WASHINGTON The Supreme Court on Tuesday cleared the way for the U.S. government-backed sale of Chrysler LLC to a group led by Italian carmaker Fiat SpA, a victory for the bankrupt automaker and the Obama administration.
The high court rejected a request from Indiana pension funds and other opponents of the transaction to delay the deal while they challenge Chrysler's sale to a group led by Fiat, a union-aligned trust and the U.S. and Canadian governments.
Chrysler is aiming to close its sale early in the morning on Wednesday, a person familiar with the plans said.

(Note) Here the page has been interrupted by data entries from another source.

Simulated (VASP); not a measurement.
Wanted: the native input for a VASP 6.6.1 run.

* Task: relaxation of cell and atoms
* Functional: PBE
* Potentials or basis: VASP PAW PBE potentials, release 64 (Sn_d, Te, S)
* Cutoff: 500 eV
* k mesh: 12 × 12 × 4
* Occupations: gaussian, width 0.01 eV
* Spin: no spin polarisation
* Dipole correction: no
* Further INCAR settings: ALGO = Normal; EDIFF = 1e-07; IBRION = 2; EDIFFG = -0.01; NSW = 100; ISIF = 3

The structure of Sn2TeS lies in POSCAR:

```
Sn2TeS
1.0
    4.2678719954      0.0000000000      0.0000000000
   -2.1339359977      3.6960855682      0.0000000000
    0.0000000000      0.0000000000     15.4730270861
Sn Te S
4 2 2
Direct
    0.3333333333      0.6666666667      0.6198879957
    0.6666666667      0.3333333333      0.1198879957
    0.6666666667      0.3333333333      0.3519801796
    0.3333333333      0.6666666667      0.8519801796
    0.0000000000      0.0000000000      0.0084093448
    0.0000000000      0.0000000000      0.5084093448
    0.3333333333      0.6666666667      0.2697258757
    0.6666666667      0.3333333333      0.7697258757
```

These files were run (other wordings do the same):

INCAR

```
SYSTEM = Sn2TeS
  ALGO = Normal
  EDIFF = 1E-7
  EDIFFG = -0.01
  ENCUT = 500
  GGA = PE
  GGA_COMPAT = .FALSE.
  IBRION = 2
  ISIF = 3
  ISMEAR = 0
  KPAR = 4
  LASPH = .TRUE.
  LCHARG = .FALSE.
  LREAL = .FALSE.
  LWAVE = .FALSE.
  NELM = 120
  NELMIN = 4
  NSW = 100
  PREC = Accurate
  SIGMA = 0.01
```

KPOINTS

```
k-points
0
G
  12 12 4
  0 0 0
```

To close the sale, $2 billion in funds provided by the U.S. government must be transferred to Chrysler's creditors and the wire transfer deadline had already passed by the time the high court cleared the deal late on Tuesday, this person said.
The person, who declined to be named because the plans are not yet public, said Chrysler is aiming to execute the funds transfer and close the deal by 9 a.m. EDT on Wednesday.
The Chrysler case has been widely regarded as setting a precedent for General Motors Corp, which is using a similar quick-sale strategy in its bankruptcy in New York.
The Supreme Court in a brief two-page order said the challengers had not met their burden of showing that a delay was justified.
The court's action was not a decision on the merits of the underlying legal issues, the justices said. And they said their assessment was "based on the record and proceedings in this case alone."
The Chrysler dispute marked the first time the Supreme Court had been confronted by legal issues involving the U.S. government's power to deal with the economic crisis.
The White House welcomed the high court's action.
"We are delighted that the Chrysler-Fiat alliance can now go forward, allowing Chrysler to reemerge as a competitive and viable automaker," said an White House official, speaking on condition of anonymity.
"We are gratified that not a single court that reviewed this matter, including the U.S. Supreme Court, found any fault whatsoever with the handling of this matter by either Chrysler or the U.S. government," the official said.
CAPPED THREE DAYS OF HIGH COURT ACTIVITY
The Supreme Court's refusal to block the deal capped three days of intense activity, with written briefs filed over the weekend and even earlier on Tuesday by both sides in the legal battle.
The court lifted a temporary stay of the sale granted by Supreme Court Justice Ruth Bader Ginsburg on late Monday in a move widely seen as giving the court more time to weigh whether to intervene.
The pension funds argued that the Chrysler sale unlawfully rewarded unsecured creditors ahead of secured lenders, that it amounted to an illegal reorganization plan, and that the U.S. Treasury Department overstepped its powers by using bailout funds for Chrysler when Congress intended the money for banks.
Chrysler and the Obama administration urged the Supreme Court to allow the sale to go forward and said a long delay could kill the deal, resulting in the automaker's liquidation and the loss of more than 38,000 jobs.
They cited Chrysler's worsening financial situation, with $100-million-a-day losses. The sale agreement sets a June 15 deadline to close.
It would have taken the votes of five of the nine Supreme Court members to put the deal on hold. The court acted with no recorded dissent from any of the justices.
Chrysler filed for bankruptcy protection on April 30 to complete the sale and alliance with Fiat within 60 days, in a case that analysts have seen as a test for the much bigger and more complex bankruptcy of GM.
The $2 billion sale of Chrysler's assets to a new company that will be 68 percent controlled by a healthcare trust aligned with the United Auto Workers union was approved by a U.S. bankruptcy judge on June 1.
Fiat will control 20 percent, the U.S. and Canadian governments will control the other 12 percent.
Both a federal bankruptcy judge and a U.S. appeals court in New York have approved the sale.